Root partition and usrland on one slice, /usr/local ports and src on another
Jamie Landeg-Jones
jamie at dyslexicfish.net
Sat Nov 11 20:16:00 UTC 2017
lankfordandrew at charter.net wrote:
> So what I'd like to do is put the entire freebsd system on one fairly
> small, pristine slice, but put the more bloated and ephemeral src,
> ports, /usr/local, /home portions on one big slice. I tried symlinks
> between "/src" or "/usr/src" and "/usr/ports" and tweaking some build
I too had problems doing a similar thing. I remember ports wouldn't always
work in some situations (I can't remember the details now, it was years ago)
Anyway, this was my solution, using null-mounts:
Create 2 mountable partitions, "/" and another (say "/...")
Under /... create: (for example)
mkdir /.../mnt
mkdir /.../mnt/usr.local
mkdir /.../mnt/usr.src
mkdir /.../mnt/usr.ports
...
Then bind mount then, in /etc/fstab:
/.../mnt/usr.local /usr/local nullfs rw 0 0
/.../mnt/usr.src /usr/src nullfs rw 0 0
/.../mnt/usr.ports /usr/ports nullfs rw 0 0
hidden /.../mnt tmpfs ro,uid=0,gid=0,mode=0000,size=4096,inodes=14 0 0
Basically, the directories under /.../mnt/ in fstab are additionally
mounted onto the specified directory.
The last entry above is optional. I know it will make some people shiver!

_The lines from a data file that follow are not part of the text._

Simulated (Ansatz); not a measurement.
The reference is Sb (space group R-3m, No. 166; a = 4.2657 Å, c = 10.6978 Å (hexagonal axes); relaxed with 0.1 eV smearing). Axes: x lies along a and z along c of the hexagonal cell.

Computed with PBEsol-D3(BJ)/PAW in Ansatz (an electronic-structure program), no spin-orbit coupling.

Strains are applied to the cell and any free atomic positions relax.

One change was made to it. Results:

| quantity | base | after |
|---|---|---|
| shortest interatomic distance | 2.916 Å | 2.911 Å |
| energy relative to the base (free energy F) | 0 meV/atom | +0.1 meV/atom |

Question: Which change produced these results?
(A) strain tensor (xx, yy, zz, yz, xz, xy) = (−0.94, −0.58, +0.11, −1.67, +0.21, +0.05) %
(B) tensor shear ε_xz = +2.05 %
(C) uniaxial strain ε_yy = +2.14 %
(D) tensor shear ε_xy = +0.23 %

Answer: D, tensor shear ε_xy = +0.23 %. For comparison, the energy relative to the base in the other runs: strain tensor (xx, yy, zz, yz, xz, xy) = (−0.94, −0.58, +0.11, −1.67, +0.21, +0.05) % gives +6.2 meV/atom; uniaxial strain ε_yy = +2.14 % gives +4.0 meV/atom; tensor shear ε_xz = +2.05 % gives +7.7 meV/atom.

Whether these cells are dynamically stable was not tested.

- What it does is mount a blank, empty, unwritable temp disk
over /.../mnt , masking the directory and it's contents, so that files on
the filesystem won't get exposed twice. This means things that walk '/',
like file-stat scripts, and backups won't need specific modifications to
remove duplicates listings. This works, so long as the directories beneath
/.../mnt are mounted before the hidden fs.
The reason I use /.../mnt/filesys rather than /.../filesys is so that
operational directories, such as /.../.snap and /.../lost+found are not
made unacessable by the hidden mount.